I got the name from an engraving above a clock in the center of the building above the archway, that says: Pavillion Sully, but of course it must have a better name then that. I believe if you walked through the archway you came to the courtyard of the Louvre with the crazy glass pyramid.
That pyramid caused a big controversy and I can see why. I don’t care what people say, they don’t go to Paris to see contemporary art. They go to see art that was once contemporary. In other words, they (myself included) would like to see a great building in honor or Van Gogh. Possibly a buildig that brings back the feeling of the night pool hall – all hallucinogenic yellows and greens and probably the result of too much drink, or was he eating his paints. Whatever. The world that people come to see wasn’t about angles, pyramids, or modern statements. And on top of all that, not even an original idea.
But, I lived around the corned from the Pavillion Sully, and got there early, several times, hoping to find it empty. You could do it if you arrived a bit before sunrise. Why I should even want to find it empty – that I don’t remember – but the building is lined with larger than life statues – and that seemed to be all it needed at the time.
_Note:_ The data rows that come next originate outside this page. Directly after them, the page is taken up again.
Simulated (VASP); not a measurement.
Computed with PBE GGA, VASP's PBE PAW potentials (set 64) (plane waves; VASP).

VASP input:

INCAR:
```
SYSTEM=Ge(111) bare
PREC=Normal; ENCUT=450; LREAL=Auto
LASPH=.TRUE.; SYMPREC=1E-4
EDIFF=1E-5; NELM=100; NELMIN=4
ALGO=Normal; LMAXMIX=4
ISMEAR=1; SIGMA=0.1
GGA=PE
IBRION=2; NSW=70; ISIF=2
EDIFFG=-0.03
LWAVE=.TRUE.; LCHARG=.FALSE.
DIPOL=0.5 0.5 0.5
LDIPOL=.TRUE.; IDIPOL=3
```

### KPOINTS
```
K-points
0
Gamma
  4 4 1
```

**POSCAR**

And twenty plus years later, scanning the empty courtyard – with the memories of seeing the glass pyramid on the other side – and waiting there while the sun came up and tourists began to line up; and I would soon be one of those tourists.
Just like New York. Hard to know which is the most photographed city in the world, Paris or New York (probably New York) but the issues for the photographer are the same: make this shot that has been done a million times (literally) different; somehow – different. And even harder, don’t make it look like it was different for the sake of being different. That it is just a very simple picture that didn’t have any planning. A picture of a building that I’m not even sure I know the real exact name of. But it feels right to me. Yes – it does.



Dave
You are wrong about the pyramid! It’s amagnificent contemporary foil for the formerly contemporary architecture.